1. An electromagnetic clutch-controlled electric blind comprising:
a blind body, said blind body having a headrail and a slat set, said headrail having an internal holding chamber, said slat set having a plurality of slats; a power drive, said power drive having a reversible motor, and at least one electromagnetic clutch controlled between a first position coupled to said motor and a second position disconnected from said motor; an amplitude modulation set, said amplitude modulation set having a spindle coupled to said motor for rotation with said motor to lift/lower said slats to the desired elevation; a frequency modulation set, said frequency modulation set having a spindle coupled to said motor through said electromagnetic clutch and adapted for controlling tilting angle of said slats; further comprising an amplitude modulation detection unit mounted in the internal holding chamber of said headrail and adapted to stop said motor when said amplitude modulation detection unit lifted/lowered said slats to a limit position; and wherein said amplitude modulation detection unit comprises a locating block fixedly mounted in the internal holding chamber of said headrail, said locating block having a center screw hole, two limit switches provided inside the internal holding chamber of said headrail and disposed at two sides relative to said locating block, a roller fixedly mounted on the spindle of said amplitude modulation set for synchronous rotation and threaded into the center screw hole of said locating block for axial movement between said limit switches to trigger said limit switches to stop said motor when touched one of said limit switch upon rotation of the spindle of said amplitude modulation set.
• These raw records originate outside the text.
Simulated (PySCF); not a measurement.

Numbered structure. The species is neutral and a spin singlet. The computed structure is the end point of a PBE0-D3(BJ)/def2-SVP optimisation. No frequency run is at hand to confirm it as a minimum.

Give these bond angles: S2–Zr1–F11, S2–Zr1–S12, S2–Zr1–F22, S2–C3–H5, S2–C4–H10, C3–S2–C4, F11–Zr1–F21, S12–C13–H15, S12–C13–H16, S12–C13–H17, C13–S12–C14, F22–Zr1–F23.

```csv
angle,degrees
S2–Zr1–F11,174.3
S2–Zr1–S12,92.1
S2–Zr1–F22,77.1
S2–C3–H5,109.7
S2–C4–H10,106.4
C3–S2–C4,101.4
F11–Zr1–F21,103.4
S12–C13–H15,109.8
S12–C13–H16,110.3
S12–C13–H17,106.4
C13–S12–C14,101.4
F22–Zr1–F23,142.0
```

12. An electromagnetic clutch-controlled electric blind comprising:
a blind body, said blind body having a headrail and a slat set, said headrail having an internal holding chamber, said slat set having a plurality of slats; a power drive, said power drive having a reversible motor, and at least one electromagnetic clutch controlled between a first position coupled to said motor and a second position disconnected from said motor; an amplitude modulation set, said amplitude modulation set having a spindle coupled to said motor for rotation with said motor to lift/lower said slats to the desired elevation; a frequency modulation set, said frequency modulation set having a spindle coupled to said motor through said electromagnetic clutch and adapted for controlling tilting angle of said slats; further comprising a frequency modulation detection unit mounted in the internal holding chamber of said headrail and adapted to stop said motor when said frequency modulation set tilted said slats to a limit angular position; and wherein said frequency modulation detection unit comprises a wheel fixedly fastened to one end of the spindle of said frequency modulation set for synchronous rotation, the wheel of said frequency modulation detection unit having a left limit position detection pin, a horizontal position detection pin, and a right limit position detection pin, and a sensor mounted in the internal holding chamber of said headrail and electrically connected to said motor of said power drive, said sensor having a left limit position detection portion, a horizontal position detection portion, and a right limit position detection portion respectively disposed corresponding to the left limit position detection pin, horizontal position detection pin, and right limit position detection pin of the wheel of said frequency modulation detection unit; when said motor started to drive said frequency modulation set to tilt said slats leftwards to a left limit angular position, said left limit position detection pin induces said left limit position detection portion, thereby causing sensor to stop said motor; when said motor started to drive said frequency modulation set to tilt said slats rightwards to a right limit angular position, said right limit position detection pin induces said right limit position detection portion, thereby causing sensor to stop said motor.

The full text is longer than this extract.